- 1 head of garlic
- 4 medium beets (1 1/4 pounds)
- Kosher salt
- 2 tablespoons unsalted butter
- 2 tablespoons extra-virgin olive oil
- 1/2 small onion, thinly sliced
- 4 thyme sprigs
- 4 small rosemary sprigs
- Freshly ground pepper
- 2 ounces baby arugula (2 cups)
- Preheat the oven to 375°. Cut off the top 1/2 inch of the head of garlic. Wrap the garlic in aluminum foil and bake for about 45 minutes, until very soft.
- Meanwhile, in a medium saucepan, cover the beets with cold water and add a generous pinch of salt. Simmer the beets over moderately low heat until tender, 30 minutes. Drain and let cool slightly, then peel the beets.
- On a work surface, using a mug or the bottom of a small bowl, gradually press down on the beets until they are about 3/4 inch thick and cracked around the edges; try to keep the beets whole.

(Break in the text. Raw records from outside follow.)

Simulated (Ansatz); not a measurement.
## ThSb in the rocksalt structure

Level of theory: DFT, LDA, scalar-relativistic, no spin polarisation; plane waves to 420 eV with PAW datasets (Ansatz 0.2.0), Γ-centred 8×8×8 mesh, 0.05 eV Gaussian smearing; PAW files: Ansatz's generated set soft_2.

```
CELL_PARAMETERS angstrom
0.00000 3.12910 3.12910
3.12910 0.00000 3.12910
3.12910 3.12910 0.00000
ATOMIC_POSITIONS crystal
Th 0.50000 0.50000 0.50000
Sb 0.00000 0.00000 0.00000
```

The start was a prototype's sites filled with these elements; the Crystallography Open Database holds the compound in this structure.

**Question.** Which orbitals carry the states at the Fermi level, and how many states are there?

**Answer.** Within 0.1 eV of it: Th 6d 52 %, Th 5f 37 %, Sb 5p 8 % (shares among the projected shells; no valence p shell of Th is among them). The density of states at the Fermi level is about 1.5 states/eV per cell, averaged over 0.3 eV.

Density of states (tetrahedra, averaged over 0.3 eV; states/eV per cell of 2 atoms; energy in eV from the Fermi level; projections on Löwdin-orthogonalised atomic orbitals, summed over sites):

- In a large cast-iron skillet, melt the butter in the olive oil. Add the beets and cook over moderately high heat until crusty on the bottom, 4 minutes. Turn the beets and scatter the onion, thyme, rosemary and roasted head of garlic all around. Season with salt and pepper. Cook over moderately high heat, gently stirring the onion and herbs, until the onion is just soft and the beets are crusty, 4 minutes. Transfer the beets, onion and herbs to plates or a platter and scatter the arugula over the top. Squeeze the roasted garlic cloves from their skins and scatter them over the top. Spoon the pan juices over the arugula and serve.
The roasted garlic and boiled beets can be refrigerated separately for up to 2 days; let return to room temperature before proceeding.